Reputation: 3048
I have some code like the following:
import multiprocessing as mp
connection: module.Connection
def client_id():
for i in range(mp.cpu_count*2):
yield i
def initproc(host: str, port: int, client_id: int):
global connection
connection.connect(host, port, client_id)
def main():
host = "something"
port = 12345
mp.get_context("spawn").Pool(processes=mp.cpu_count()*2,
initializer=initproc,
initargs=(host, port, client_id())) as p:
res = p.starmap(processing_function, arg_list)
for the purposes of the question processing_function and arg_list are not relevant.
The issue is that I get an error with this:
ForkingPickler(file, protocol).dump(obj)
TypeError: cannot pickle 'generator' object
Is there any way to create an initialize a process in the pool in such a way that on of the arguments to initialize it would be the next number in a sequence?
P.S. In the code as written it may be possible to initialize all connection objects outside of the initializer function but in my particular instance it is not. I need to pass arguments for connection into the initializer.
Upvotes: 3
Views: 1262
Reputation: 47034
Although the accepted answer works, it seems to make an assumption on implementation details and is therefore not very reliable.
A different approach is to establish a Queue before calling Pool.map():
from multiprocessing import Pool,Queue
worker_id = None
def worker_init(q):
global worker_id
worker_id = q.get()
def work(w):
print("worker #%d working on %s"%(worker_id,w))
n = 3
q = Queue(n)
for i in range(n): q.put(i)
pool = Pool(n,initializer=worker_init,initargs=(q,))

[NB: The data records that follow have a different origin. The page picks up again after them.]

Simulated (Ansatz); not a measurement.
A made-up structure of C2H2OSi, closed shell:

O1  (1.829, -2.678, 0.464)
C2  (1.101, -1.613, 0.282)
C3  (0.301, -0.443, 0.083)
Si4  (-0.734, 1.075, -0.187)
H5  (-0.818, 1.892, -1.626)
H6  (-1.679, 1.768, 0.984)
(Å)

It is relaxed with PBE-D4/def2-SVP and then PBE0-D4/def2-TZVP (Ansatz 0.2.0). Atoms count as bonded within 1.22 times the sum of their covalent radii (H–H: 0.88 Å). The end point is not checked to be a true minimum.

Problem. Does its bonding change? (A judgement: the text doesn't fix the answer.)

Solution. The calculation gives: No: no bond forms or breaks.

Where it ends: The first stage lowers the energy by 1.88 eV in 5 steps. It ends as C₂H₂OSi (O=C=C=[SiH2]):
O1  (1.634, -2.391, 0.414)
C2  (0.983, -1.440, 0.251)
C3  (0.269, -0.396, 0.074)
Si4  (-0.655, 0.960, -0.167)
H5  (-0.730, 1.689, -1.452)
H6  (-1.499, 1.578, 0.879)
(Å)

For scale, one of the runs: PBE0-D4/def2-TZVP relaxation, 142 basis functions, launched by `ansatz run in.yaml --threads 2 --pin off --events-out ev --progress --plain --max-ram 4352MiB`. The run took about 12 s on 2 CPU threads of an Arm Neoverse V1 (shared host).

pool.map(work,range(10,10+3*n))
which should output something similar to:
worker #0 working on 10
worker #2 working on 12
worker #1 working on 11
worker #2 working on 13
worker #0 working on 14
worker #2 working on 16
worker #1 working on 15
worker #2 working on 17
worker #0 working on 18
Upvotes: 0
Reputation: 21654
A simple solution for your case would be to use the sequential number of the child-process which is contained in the Process.name
. You could extract it with...
mp.current_process().name.split('-')[1]
If you need more control over where the sequence starts, you could use multiprocessing.Value
as a counter from which workers get their unique number.
import multiprocessing as mp
import time
def init_p(client_id):
with client_id.get_lock():
globals()['client_id'] = client_id.value
print(f"{mp.current_process().name},"
f" {mp.current_process().name.split('-')[1]}," # alternative
f" client_id:{globals()['client_id']}")
client_id.value += 1
if __name__ == "__main__":
ctx = mp.get_context("spawn")
client_ids = ctx.Value('i', 0)
with ctx.Pool(
processes=4,
initializer=init_p,
initargs=(client_ids,)
) as pool:
time.sleep(3)
Output:
SpawnPoolWorker-2, 2, client_id:0
SpawnPoolWorker-3, 3, client_id:1
SpawnPoolWorker-1, 1, client_id:2
SpawnPoolWorker-4, 4, client_id:3
Process finished with exit code 0
Upvotes: 2